Seminar: Neural Networks

Seminar Supervisor

Prof. Dr. Evgeny Spodarev

Seminar Advisor

Albert Rapp, M. Sc.

Date and Place

Depending on the number and preferences of the participants we will meet weekly or in blocks.  
Place: TBA.


The level of difficulty in this seminar is varying between the different topics. The audience is at least supposed to be familiar with basic probability, statistics, basic analysis and measure theory. We ensure the participants that most of the 'beyond' knowledge will be learned during the seminar.

Intended Audience

Bachelor and Master students in any mathematical programme of studies. 
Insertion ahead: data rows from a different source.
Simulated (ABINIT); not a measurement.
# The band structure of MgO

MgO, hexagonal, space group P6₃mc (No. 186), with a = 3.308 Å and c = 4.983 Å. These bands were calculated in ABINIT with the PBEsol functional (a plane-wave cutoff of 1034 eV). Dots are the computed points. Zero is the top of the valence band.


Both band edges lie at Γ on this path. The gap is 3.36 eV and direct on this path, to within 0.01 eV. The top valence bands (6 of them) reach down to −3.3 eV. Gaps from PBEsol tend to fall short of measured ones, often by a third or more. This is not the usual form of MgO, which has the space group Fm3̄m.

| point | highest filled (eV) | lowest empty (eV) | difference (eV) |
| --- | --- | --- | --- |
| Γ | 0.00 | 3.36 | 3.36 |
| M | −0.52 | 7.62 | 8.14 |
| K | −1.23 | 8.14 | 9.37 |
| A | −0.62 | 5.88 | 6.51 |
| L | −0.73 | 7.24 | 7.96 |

The first three talks will be about classical statistical learning techniques and not immediately connected to neural networks (NN). This is perhaps somewhat surprising but we believe that it is important to make sure that every student understands general concepts before we move on to highly specialized NN. After all, there are just one out of many statistical learning methods. Therefore, the first three talks are intended to introduce concepts such as overfitting, loss functions, crossvalidation, etc. Be it NN or random forests or basic linear regression, these concepts are important in any kind of statistical learning setting. Also, we will cover stochastic gradient descent which is an important technique not only for NN.

To make things feel less abstract, the concepts will be explained through the lense of (generalized) linear models and random forests. While these models are, of course, not as glamorous as NN, they are better understood than NNs such that we can focus on learning these concepts in “mathematically safer” setting.

  • Talk 1: Machine Learning Terminology with Linear Regression (B)
  • Talk 2: Machine Learning Terminology with Random Forests (B/M)
  • Talk 3: Stochastic Gradient Descent for Generalized Linear Models (M)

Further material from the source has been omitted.